Quote from: redbaron73 on May 09, 2023, 08:25:54 PM
I hesitate to think that adding a hypervisor layer would improve performance, but I am certainly willing to try that. It seems like an additional bottleneck layer.

Adding the hypervisor layer might not improve performance, but if it does, it might highlight a potential driver / other issue in FreeBSD. Your CPU is supported on all current versions of ESXi. QEMU/KVM-based, e.g. Proxmox, should be fine too.

Quote from: benyamin on May 09, 2023, 10:09:55 PM
You might also want to check for BIOS (a new one just got released) and CPU microcode updates too.

Might want to be sure these are the latest, especially the CPU microcode. The most recent update for your CPU at the time of posting is 10 August 2022, revision 02006e05. The microcode update *should* be in a suitably recent DELL BIOS, but you may want to check...

If the hardware matches, the hypervisor can push 20gbit/s.

It adds almost nothing and if you are worried then use passthrough on the NIC's

Quote from: redbaron73 on May 08, 2023, 09:54:21 PM
...2x Mellanox Connectx-5 Dual 100Gb Nics.
I have my WAN configured as Lagg0-Vlan300, and Lan as Lagg1-Vlan10
I have tested with iperf3 on LAN ... and can never exceed 3000Mbs.
When booting the system on debian live, and configuring the interfaces to match the OpnSense I am able to get ... 930Gb from LAN using ntttcp.

@rebdbarrow73, just looking at your first post again...

What LAGG protocol did you use and did you match the configuration on the switch? In any case, i.e. no matter which protocol you do use, you will not be able to exceed 100Gbps, i.e. the speed of a single interface, per connection. Did you also bond the NICs on the Debian Live system? Presuming you haven't already done so, I would recommend unbonding the LAGG for the purpose of initial testing and use a single NIC for now.

You mention 930Gb, but this seems ambiguous to me. I presumed you meant 93Gbps of throughput, which is very close to wire speed. Also, how many connections did you use in your test?

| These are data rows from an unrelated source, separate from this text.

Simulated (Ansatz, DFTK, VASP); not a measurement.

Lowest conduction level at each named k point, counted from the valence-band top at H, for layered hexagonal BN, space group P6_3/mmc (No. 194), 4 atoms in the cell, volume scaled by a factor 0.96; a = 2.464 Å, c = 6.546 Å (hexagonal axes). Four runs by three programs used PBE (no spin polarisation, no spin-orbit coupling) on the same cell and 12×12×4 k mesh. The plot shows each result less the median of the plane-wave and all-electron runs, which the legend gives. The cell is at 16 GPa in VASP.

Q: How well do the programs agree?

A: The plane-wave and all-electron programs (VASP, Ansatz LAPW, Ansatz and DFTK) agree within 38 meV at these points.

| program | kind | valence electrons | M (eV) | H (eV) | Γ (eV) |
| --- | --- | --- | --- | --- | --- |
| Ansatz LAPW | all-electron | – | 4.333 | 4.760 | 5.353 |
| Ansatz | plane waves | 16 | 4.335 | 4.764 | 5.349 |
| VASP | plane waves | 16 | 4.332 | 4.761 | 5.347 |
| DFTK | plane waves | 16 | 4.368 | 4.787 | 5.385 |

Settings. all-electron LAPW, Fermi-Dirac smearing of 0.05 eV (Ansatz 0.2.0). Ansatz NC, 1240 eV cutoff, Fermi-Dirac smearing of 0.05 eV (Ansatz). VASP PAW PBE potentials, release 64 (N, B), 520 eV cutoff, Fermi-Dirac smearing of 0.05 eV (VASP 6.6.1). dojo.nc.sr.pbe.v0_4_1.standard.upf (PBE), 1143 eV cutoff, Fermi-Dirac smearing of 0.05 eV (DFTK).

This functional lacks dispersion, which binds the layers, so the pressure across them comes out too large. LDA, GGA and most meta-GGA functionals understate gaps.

I note that you are using two different test programs, iperf3 and ntttcp. If possible, it would be best to use the same program on each test platform (or alternatively both programs on each platform).

Quote from: Supermule on May 11, 2023, 06:18:11 PM
If the hardware matches, the hypervisor can push 20gbit/s.
It adds almost nothing and if you are worried then use passthrough on the NIC's

The idea for the test would be to homogenise the hardware of the two different test platforms by way of virtualisation. If the results are the same between the two, then the underlying problem is likely due to a driver issue. For that reason you shouldn't use passthrough for the test.

That being said, per @Supermule's post, your production use case might find hypervisor limits sufficient and you could switch to passthrough NICs (at least some of them) in production if necessary - although in your case, I suspect this would result in SPOFs.

It is also worth noting that using a firewall "on top" of a hypervisor results in additional multiple potential attack vectors, especially if there is no bastion host between the public internet and OPNsense (or any other firewall for that matter).

This is what I got from ConnectX-3 and FreeBSD-12. 3.2Gbit\sec and no more. And it could hang up Mellanox NIC and only power reset could help. My issues were IB drivers and I could not resolve it, so went for CentOS. On Linux I'v got about 20+ Gbit\sec on the same hardware. It was not NAT , but direct NIC-to-NIC tests. So I see that even today FreeBSD with Mellanox is not a good mix.

12.3 is a bit old.  Can you see if the results change with 13.2 and/or the upcoming 14?

Quote from: ilya_rt on May 15, 2023, 10:56:41 PM
My issues were IB drivers...
I'm pretty sure we are dealing with the Ethernet here and not InfiniBand too.
Like comparing apples with oranges...
Same with FreeBSD 12.3 vs. 13.1.
Same with ConnectX-3 vs. ConnectX-5 (different driver base).